Ali Baba and the 40 positions

nczempin · Post by **nczempin** » Wed Sep 19, 2007 12:13 pm

bob wrote: And we dance around how many games are needed, quoting statistics that depend on an infinite number of games, or on a few games, or on the phase of the moon. When the only point I started out with was that it takes far more games than most believe to really understand which program is better or which version is better or which programming change is better. And nothing has changed that point at all, we've just wasted a ton of time on side-issues...

Okay, I'll try to ask the question the other way round:
Under what, if any, circumstances would you deem a low, but not too low, number of games (let's say, a gauntlet against 20 engines, match of two against each), to be acceptable? Be as extreme as you like.
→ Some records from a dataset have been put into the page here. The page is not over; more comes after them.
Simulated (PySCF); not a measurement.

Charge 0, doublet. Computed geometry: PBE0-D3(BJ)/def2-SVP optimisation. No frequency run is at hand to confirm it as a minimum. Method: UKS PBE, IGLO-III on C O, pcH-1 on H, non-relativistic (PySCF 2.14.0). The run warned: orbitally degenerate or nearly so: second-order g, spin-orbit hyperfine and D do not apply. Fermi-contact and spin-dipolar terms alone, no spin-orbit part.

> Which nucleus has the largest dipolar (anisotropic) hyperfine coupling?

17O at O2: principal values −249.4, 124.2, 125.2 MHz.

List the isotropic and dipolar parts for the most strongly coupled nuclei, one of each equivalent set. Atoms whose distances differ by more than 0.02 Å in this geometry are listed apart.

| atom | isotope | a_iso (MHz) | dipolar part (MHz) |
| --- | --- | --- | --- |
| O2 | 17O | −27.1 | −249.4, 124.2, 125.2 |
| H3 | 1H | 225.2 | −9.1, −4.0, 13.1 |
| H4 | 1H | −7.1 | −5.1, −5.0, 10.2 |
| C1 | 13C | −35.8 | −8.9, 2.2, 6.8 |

Albert Silver · Post by **Albert Silver** » Wed Sep 19, 2007 4:12 pm

nczempin wrote:
bob wrote: And we dance around how many games are needed, quoting statistics that depend on an infinite number of games, or on a few games, or on the phase of the moon. When the only point I started out with was that it takes far more games than most believe to really understand which program is better or which version is better or which programming change is better. And nothing has changed that point at all, we've just wasted a ton of time on side-issues...
Okay, I'll try to ask the question the other way round:
Under what, if any, circumstances would you deem a low, but not too low, number of games (let's say, a gauntlet against 20 engines, match of two against each), to be acceptable? Be as extreme as you like.

I suppose it depends on whether you find 2-game matches to be acceptable. I presume it isn't the same position repeated 200 times (100 with each color). The point of a suite like Nunn's is that it creates reproducible equal conditions for each engine without book quality interference. In other words, it tests only the engine. If you allow random opening choices, you are increasing the variance in the results, no?

Albert

bob · Post by **bob** » Wed Sep 19, 2007 4:37 pm

nczempin wrote:
bob wrote: And we dance around how many games are needed, quoting statistics that depend on an infinite number of games, or on a few games, or on the phase of the moon. When the only point I started out with was that it takes far more games than most believe to really understand which program is better or which version is better or which programming change is better. And nothing has changed that point at all, we've just wasted a ton of time on side-issues...
I don't contest your point that "it takes more games than most believe"; I agree that that many are too quick in their judgement.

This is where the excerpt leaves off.